RE: ** POTENTIAL FRAUD ALERT - RED HAT ** [PATCH v2 1/1] Drivers: hv: vmbus: Increase wait time for VMbus unload
From: Vitaly Kuznetsov
Date: Wed Apr 21 2021 - 04:25:01 EST
Michael Kelley <mikelley@xxxxxxxxxxxxx> writes:
> From: Vitaly Kuznetsov <vkuznets@xxxxxxxxxx> Sent: Tuesday, April 20, 2021 2:32 AM
>>
>> Michael Kelley <mikelley@xxxxxxxxxxxxx> writes:
>>
>> > When running in Azure, disks may be connected to a Linux VM with
>> > read/write caching enabled. If a VM panics and issues a VMbus
>> > UNLOAD request to Hyper-V, the response is delayed until all dirty
>> > data in the disk cache is flushed. In extreme cases, this flushing
>> > can take 10's of seconds, depending on the disk speed and the amount
>> > of dirty data. If kdump is configured for the VM, the current 10 second
>> > timeout in vmbus_wait_for_unload() may be exceeded, and the UNLOAD
>> > complete message may arrive well after the kdump kernel is already
>> > running, causing problems. Note that no problem occurs if kdump is
>> > not enabled because Hyper-V waits for the cache flush before doing
>> > a reboot through the BIOS/UEFI code.
>> >
>> > Fix this problem by increasing the timeout in vmbus_wait_for_unload()
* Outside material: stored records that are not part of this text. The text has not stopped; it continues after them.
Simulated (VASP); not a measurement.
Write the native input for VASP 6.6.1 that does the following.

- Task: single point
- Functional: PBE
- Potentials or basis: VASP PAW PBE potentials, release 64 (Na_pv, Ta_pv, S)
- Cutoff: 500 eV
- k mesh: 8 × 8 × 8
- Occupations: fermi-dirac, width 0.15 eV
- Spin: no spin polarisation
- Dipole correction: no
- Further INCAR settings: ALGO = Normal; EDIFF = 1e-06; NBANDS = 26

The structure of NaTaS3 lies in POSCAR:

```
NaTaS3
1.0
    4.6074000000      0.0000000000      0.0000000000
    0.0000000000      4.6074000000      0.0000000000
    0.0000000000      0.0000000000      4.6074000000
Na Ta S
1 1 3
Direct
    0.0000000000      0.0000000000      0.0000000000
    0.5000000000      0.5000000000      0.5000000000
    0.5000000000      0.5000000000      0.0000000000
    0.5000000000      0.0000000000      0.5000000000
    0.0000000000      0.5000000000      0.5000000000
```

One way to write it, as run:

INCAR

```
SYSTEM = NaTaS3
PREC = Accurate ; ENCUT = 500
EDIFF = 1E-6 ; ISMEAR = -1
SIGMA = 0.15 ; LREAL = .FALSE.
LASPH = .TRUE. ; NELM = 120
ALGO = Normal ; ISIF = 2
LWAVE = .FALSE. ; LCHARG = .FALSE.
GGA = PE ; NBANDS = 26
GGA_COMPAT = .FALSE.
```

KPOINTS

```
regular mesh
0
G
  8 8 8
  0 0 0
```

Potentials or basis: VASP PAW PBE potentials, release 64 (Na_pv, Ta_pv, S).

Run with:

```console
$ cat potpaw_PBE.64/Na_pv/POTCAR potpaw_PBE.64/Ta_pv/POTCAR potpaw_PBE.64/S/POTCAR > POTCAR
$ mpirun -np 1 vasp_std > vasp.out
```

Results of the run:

>> > to 100 seconds. Also output periodic messages so that if anyone is
>> > watching the serial console, they won't think the VM is completely
>> > hung.
>> >
>> > Fixes: 911e1987efc8 ("Drivers: hv: vmbus: Add timeout to vmbus_wait_for_unload")
>> > Signed-off-by: Michael Kelley <mikelley@xxxxxxxxxxxxx>
>> > ---
>> >
>> > Changed in v2: Fixed silly error in the argument to mdelay()
>> >
>> > ---
>> > drivers/hv/channel_mgmt.c | 30 +++++++++++++++++++++++++-----
>> > 1 file changed, 25 insertions(+), 5 deletions(-)
>> >
>> > diff --git a/drivers/hv/channel_mgmt.c b/drivers/hv/channel_mgmt.c
>> > index f3cf4af..ef4685c 100644
>> > --- a/drivers/hv/channel_mgmt.c
>> > +++ b/drivers/hv/channel_mgmt.c
>> > @@ -755,6 +755,12 @@ static void init_vp_index(struct vmbus_channel *channel)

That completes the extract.